George C.S. Lin | Remaking Urban Landscape in China’s Large Cities: State-Society Nexus and the Reproduction of Space amidst Accelerated Urbanization

New Chinese City

04/03/2019 12:00 am

4:00–6:00 pm

180 Doe Library

Co-sponsored by Center for Chinese Studies (CCS)

 

Speaker: George C.S. Lin, Chair Professor of Geography, Department of Geography, The University of Hong Kong

Panelist/Discussant: You-tien Hsing, Professor of Geography, UC Berkeley

Phenomenal transformation of the landscape in Chinese cities has been conventionally understood as the spatial outcome of the reformation of state-market relations. The current urban landscape observable today is described as a juxtaposition of two elements, namely the legacy of the socialist city and the newly emerged space of marketization. This research identifies a new wave of urbanization in which a reformulated state-society relationship has given rise to a new landscape of urban redevelopment. The remaking of China’s urban landscape is effectively shaped not so much by forces of agglomeration economies or bid-rent dynamism but instead by a negotiation and reconciliation of the interests between the state and society. The bottleneck over urban renewals is overcome by local initiatives to redefine who gets what rather than who owns what. Existing land users are motivated by a decentralized power of decision-making and a share of the land conveyance income previously monopolized by the state. Contrary to normal expectation, no significant correlation is found between the extent of urban redevelopment and population density, level of development and degree of marketization and openness. Urban redevelopment tends to prevail in those modes of land disposition that are either monopolized by the state or subject to close-door negotiation. Chinese land users are found to be more concerned over exclusivity than transferability of property rights. Redevelopment is less contentious in a “village-in the city” where decisions are made by the collective organization internally than the other involving developers externally. Land use intensity and efficiency have been improved along with intensified social exclusion and marginalization. Findings of this research call for special attention to be paid to China’s reformulated state-society relations as a new driving force reshaping its restless urban landscape. Current planning and policy making need to be critically re-evaluated so as to take a better consideration and protection of the interests of the displaced workers, landless villagers, resettled residents, and removed migrant population.

About the speaker:

Professor George C.S. Lin received his Ph.D. degree in Human Geography from the University of British Columbia, Vancouver, Canada, 1994; MA in Urban Geography from the University of Akron, Ohio, USA, 1989; MSc in Economic Geography from Sun Yat-sen University, Guangzhou, China, 1984; BSc in City Planning from Sun Yat-sen University, Guangzhou, China, 1981. 

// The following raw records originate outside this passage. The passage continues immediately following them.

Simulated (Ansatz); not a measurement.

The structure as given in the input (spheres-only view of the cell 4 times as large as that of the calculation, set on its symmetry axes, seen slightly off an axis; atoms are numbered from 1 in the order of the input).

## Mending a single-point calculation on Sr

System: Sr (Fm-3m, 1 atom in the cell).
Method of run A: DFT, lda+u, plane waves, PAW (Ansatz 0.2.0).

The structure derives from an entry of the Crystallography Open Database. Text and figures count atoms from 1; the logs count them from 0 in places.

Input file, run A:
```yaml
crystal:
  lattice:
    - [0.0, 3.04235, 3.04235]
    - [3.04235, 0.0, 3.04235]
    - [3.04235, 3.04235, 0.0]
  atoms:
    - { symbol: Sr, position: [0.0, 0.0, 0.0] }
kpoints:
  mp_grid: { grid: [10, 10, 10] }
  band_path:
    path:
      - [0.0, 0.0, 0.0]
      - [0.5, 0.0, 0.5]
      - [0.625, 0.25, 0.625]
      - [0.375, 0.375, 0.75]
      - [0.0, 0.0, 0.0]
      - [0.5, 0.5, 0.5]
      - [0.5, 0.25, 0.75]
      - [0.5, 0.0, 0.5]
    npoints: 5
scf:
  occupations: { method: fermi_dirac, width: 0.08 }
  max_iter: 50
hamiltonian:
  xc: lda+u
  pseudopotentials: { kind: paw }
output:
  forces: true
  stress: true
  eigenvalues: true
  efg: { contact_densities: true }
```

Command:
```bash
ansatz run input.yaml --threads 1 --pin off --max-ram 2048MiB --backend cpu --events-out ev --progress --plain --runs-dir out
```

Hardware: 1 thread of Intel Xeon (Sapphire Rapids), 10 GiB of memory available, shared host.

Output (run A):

He is the author of Red Capitalism in South China: Growth and Development of the Pearl River Delta (University of British Columbia Press, Vancouver, Canada, 1997), Developing China: Land, Politics, and Social Conditions (Routledge, London, 2009), co-author of China’s Urban Space: Development under Market Socialism (Routledge, London, 2007), and over 90 articles published in internationally refereed journals and books. 

His research interests include China’s urban development and urbanization, land use and land management, the growth of urbanism, rural industrialization and regional development in the Pearl River Delta, transnationalism, cross-border population mobility, and the geography of Chinese diaspora.